## Monday, August 09, 2010

### On the Deolalikar proof: Crowdsourcing the discussion ?

By now everyone knows about the new proposed proof that P $\ne$ NP by Vinay Deolalikar. Better minds than mine are on the case right now, and little snippets of questions are coming out in comments (especially on Dick Lipton's original post).

It's a little hard to keep track of all the discussions, so I thought I'd try a crowd-sourcing experiment. At this link is a google doc that contains some of the initial discussion topics being raised around the proof. It's crudely organized, with a section for each major set of issues, and paragraphs for each person's comment, with sourcing via URL.
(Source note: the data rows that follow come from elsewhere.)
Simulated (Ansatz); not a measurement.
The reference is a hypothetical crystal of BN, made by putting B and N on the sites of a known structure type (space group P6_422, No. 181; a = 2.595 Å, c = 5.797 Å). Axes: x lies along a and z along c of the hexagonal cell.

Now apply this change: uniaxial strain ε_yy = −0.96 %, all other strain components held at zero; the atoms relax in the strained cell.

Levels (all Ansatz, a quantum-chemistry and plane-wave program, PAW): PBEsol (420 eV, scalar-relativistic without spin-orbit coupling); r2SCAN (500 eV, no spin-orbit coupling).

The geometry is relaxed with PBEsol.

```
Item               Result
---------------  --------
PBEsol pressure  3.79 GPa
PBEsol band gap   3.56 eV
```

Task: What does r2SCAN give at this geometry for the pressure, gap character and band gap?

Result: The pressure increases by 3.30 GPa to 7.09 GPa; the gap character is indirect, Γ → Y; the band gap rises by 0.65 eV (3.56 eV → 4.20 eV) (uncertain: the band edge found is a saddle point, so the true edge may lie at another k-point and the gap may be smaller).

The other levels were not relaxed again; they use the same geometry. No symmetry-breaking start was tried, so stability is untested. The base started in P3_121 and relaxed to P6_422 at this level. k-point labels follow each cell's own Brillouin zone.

It's editable, so here's the idea. As you see issues get raised and resolved, enter that into the doc. The following rules apply:
• No discussions: this should be comment/resolution only !
• No personal, or nontechnical commentary. This is purely for discussion of the mathematics involved, and nothing else
• Add references (urls, or whatever) whenever possible, and quote all context so as not to cause miscommunication.
The goal is to collect the discussions in one place. Ideally, this would be some kind of polymath setup, and maybe it can be converted over to that (if someone does set it up that way, I'll add a link here).

Let's see if this works !

1. Colour me stupid, but how do you add the document (so you can use the latex editor mentioned in it)?

Also, is there any "latest changes" mechanism?

2. Click on it as if to edit it. This will enter it into your docs folder on google docs. Now switch over to docs.latexlab.org. It will open a default document. Go to File -> Open, and ask to view ALL documents (not just starred ones), and then you will see this document in the drop down list.

In google docs, you can look at revision history of a document.

3. Great idea. Hope that it works.

http://rjlipton.wordpress.com/2010/08/09/issues-in-the-proof-that-p≠np

on Lipton's blog, I'd say that you already have the basic polymath structure: a research thread (Lipton's post), a discussion thread (this post), a wiki (the Google Doc), and (last, but definitely not least) a suitable group of participants and moderators. It will be interesting to see how this experiment evolves.

5. And now, the super simplified version, to keep the "bachelors in CS with vague remembrances of something involving capitals letters in an algorithms course" set interested:

http://doespequalnp.com/
(and also http://ispequaltonp.com)

While the proof is being studied, I'm going to keep a one sentence update on there (the content reduction feels like an insult, but, well, that's the web these days), plus latest paper and discussion links.

6. I can't access the document. Error message: "There are currently too many people viewing this document. Please try again later."

Maybe there is a better venue than Google Docs.

7. Wow ! that's bizarre. I never thought that would happen. Let me see if I can do it elsewhere.

8. I wish it could be hosted somewhere other than google docs. For various reasons I don't wish to open a google account. Why not just use a blog post with a comment section? That's worked for the actual polymath projects.

9. wait about 1 minute :)

10. Such proof would have to cover all classes of approaches ... like continuous global optimization.
For example in 3SAT problem we have to valuate variables to fulfill all alternatives of triples of these variables or their negations – look that
(x OR y) can be changed into optimizing

((x-1)^2+y^2)((x-1)^2+(y-1)^2)(x^2+(y-1)^2)

and analogously seven terms for alternative of three variables. Finding global minimum of sum of such polynomials for all terms, would solve our problem. (from www .scienceforums.net/topic/49246-four-dimensional-understanding-of-quantum-computers/ )

It's going out of standard combinatorial techniques to continuous world using gradient methods, local minims removing methods, evolutionary algorithms ... it's completely different realm: numerical analysis.
Such proof could work on concrete valuations, but here we work between them.
Does/can it cover also continuous approaches?